My folks live in an old farmhouse in a very small town in a county with just one stoplight. We frequently kid them that it MUST be haunted and my mom doesn’t dispute this but my dad just rolls his eyes.
Last weekend, we had a bit of a chilling night in that old farmhouse; presented for your Halloween pleasure…
L and I usually sleep in the same room, which has a double bed and a small twin bed. The house is heavy and solid and comforting, and I always sleep well. However, that night, several hours into my REM cycle, I was jolted awake when Miss L sat bolt upright in bed, saying repeatedly and insistently, “What? What? What?” Not panicked, but urgently. I was sleep-muddled and mumbled, “Who are you talking to? Go back to sleep,” to which she responded, at a somewhat louder volume, “WHAT?”
And, undeniably, a small, somewhat curious, mild voice whispered back, from somewhere in the room, “What?”
Miss L immediately lay back down and went back to sleep. I, however, was rigid in my bed with my hair standing on end. My heart was pounding. I must be half asleep, I told myself. She said it, just very quietly, it was L, not anyone else…or anything. I didn’t really believe this, but I managed to rationalize myself back to sleep.
Until a few hours later, when I was roused – gradually, not all at once – from slumber by Miss L’s quiet murmuring from the bed across the room.
“What are you doing?” I groggily hissed.
“Asking a question,” L replied.
“I’m sleeping! To whom are you asking this question??” I said.
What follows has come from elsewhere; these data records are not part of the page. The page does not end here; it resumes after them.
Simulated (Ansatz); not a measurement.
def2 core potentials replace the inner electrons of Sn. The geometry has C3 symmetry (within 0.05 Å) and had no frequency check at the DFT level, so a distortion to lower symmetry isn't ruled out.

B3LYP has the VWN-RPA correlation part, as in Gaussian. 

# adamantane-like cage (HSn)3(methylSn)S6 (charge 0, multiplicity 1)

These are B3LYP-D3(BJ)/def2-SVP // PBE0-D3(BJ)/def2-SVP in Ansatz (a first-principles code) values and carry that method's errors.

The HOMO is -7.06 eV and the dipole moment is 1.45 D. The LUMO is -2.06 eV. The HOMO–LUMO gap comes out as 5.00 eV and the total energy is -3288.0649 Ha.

“Not you,” L said, and in the chilly silence that followed, in which my hair stood up again, L subsided back into sleep.
The next morning, she remembered nothing of the conversations, and because my mind can’t actually grasp that I heard something else whisper that one single word, I’ve convinced myself that it was her, or my own sleep-befuddled brain. Or that my 20 Days of Horror, or Marianne on Netflix have caught up with me and are playing tricks.
Did my sleep-talking daughter commune with a ghost? We’ll never know. But I also don’t know that my sleep in that old farmhouse will be as blissfully untroubled as it has been.